The Spinniest Silicone In The World

In 2018 we were amazed by the magic of quantum wizards from Purdue University that span a nanoparticle in the shape of a dumbbell to the extreme speed of sixty billion RPM (Revolutions Per Second). But Tongcang Li and his colleagues are not sleeping and decided to spin their nanoparticles even faster.

With essentially the same approach they broke their own world record by spinning the particle five times as fast than previously. Their nanoparticles made from silicon dioxide were spinning at an awesome speed of over 300 billion RPM (5GHz). Just in comparison – dental drill spin at a measly five hundred thousand RPM and the fastest spinning natural objects – pulsars – are capable of reaching around forty-three thousand RPM.

Lasers Or The Sun - It's All The Same

To get the nanoparticle spinning as extremely fast you need to have a powerful laser. First of the lasers hold the particle in place while the second one spins it. When the photons from the laser hit the nanoparticle they push on it with radiation pressure. This pressure is negligible and too weak to have any effect under normal circumstances. But in a vacuum and with such a tiny particle everything changes and the photons spin the nanoparticle to ultimate speeds.

The light-sail engine works very similarly and one day it could get our probes and even ships to other star systems. As Johannes Kepler noticed in the seventeenth century – the tail of comets always aim away from the Sun. This is because of the pressure of solar radiation. The same mechanism is used by Li's team just instead of the Sun and comets they use lasers and nanoparticles.

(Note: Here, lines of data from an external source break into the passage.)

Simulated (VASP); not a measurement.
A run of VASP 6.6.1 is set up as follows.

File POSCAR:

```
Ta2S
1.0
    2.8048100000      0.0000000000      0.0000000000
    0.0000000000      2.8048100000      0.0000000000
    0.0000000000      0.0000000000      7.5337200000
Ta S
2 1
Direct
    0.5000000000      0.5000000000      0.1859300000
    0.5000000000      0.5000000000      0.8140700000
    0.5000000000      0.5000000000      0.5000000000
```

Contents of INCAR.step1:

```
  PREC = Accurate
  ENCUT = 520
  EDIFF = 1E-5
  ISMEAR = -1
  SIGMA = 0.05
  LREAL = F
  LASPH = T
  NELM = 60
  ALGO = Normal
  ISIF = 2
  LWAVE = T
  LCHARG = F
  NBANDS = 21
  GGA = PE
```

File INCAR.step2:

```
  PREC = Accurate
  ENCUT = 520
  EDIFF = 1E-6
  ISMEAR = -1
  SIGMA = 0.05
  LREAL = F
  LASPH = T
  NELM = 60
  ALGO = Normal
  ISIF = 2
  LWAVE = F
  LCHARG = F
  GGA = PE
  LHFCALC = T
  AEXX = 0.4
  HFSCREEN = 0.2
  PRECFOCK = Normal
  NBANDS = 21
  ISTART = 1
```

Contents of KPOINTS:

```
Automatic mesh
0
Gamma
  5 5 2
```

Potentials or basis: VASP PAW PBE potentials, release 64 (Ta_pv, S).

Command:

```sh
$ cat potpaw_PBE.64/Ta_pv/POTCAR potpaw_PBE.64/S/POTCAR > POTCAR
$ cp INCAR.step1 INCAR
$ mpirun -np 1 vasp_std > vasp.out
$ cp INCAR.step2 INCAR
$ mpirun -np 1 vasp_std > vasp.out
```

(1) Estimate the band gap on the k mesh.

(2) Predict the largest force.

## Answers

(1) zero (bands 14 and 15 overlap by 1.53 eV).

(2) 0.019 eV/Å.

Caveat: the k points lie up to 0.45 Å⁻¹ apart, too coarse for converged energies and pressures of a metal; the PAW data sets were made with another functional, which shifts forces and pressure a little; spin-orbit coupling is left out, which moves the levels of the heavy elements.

The researchers are convinced that one day their system will detect vacuum friction and other quantum phenomena including nanoscale magnetism. But when it comes to vacuum friction it should be connected to virtual photons that should be constantly appearing and disappearing according to quantum mechanics. These “spectral” photons should affect the objects around them just as regular photons affect them.